The graph I showed above is the raw, unfiltered freq response for the ER18 midwoofer. Of course, it will look different once Dennis's crossover filter is added. I don't have that graph. Dennis is highly aware of the imaging created by good off-axis performance, especially in the crossover range, and all his designs take that into account.
Here is a graph from the Salk SongTower, a speaker similar to the ER18 MTM. The differences are it uses 5¼" midwoofers, a ¾" dome tweeter, and a crossover frequency a little under 2.5 kHz. The ER18 MTM response will strongly resemble this.
Two traces are shown, on-axis and 60° off-axis. Below 1 kHz, both traces are close and run parallel to each other. Between 1 and 2 kHz, the 60° trace begins falling off a bit, but the difference is still less than 3 dB. Between 2 and 3 kHz, you can see the two traces get closer and coincide at the crossover frequency. The 60° tweeter response stays close to the on-axis response until it gets above 10 kHz.
For speakers, horizontal dispersion matters more than vertical dispersion. What determines a driver's horizontal dispersion is not the shape but the diameter (for a round driver), or horizontal size (for a ribbon tweeter).
If the sound wavelength is larger than the diameter of the driver, the sound disperses widely. A driver begins to beam as the sound frequency gets high enough for the wavelength to be similar to its diameter. As the wavelength gets shorter, the beaming gets more pronounced. That's the theory, the real measurements can differ.

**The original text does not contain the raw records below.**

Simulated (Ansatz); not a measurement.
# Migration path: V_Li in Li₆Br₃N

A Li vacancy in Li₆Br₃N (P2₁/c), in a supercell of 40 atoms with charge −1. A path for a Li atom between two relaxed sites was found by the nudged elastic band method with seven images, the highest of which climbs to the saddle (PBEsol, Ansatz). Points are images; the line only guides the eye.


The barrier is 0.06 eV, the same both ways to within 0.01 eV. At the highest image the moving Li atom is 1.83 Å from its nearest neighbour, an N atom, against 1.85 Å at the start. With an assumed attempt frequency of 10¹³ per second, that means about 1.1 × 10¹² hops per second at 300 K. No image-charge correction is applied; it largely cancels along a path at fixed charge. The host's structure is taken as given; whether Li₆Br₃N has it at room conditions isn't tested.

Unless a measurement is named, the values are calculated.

To convert the size in inches to sound wavelength:
Sound travels at 1125 feet/second, or 13,500 inches/second. Divide speed of sound (inches/second) by frequency (Hz) to get wavelength (inches).
13,500 inches/sec ÷ 13,500 Hz = 1 inch
In theory a 1" dome tweeter disperses sound well as long as its lower than 13.5 kHz. But all speaker makers measure this, and in practice beaming usually begins a bit lower than theory predicts.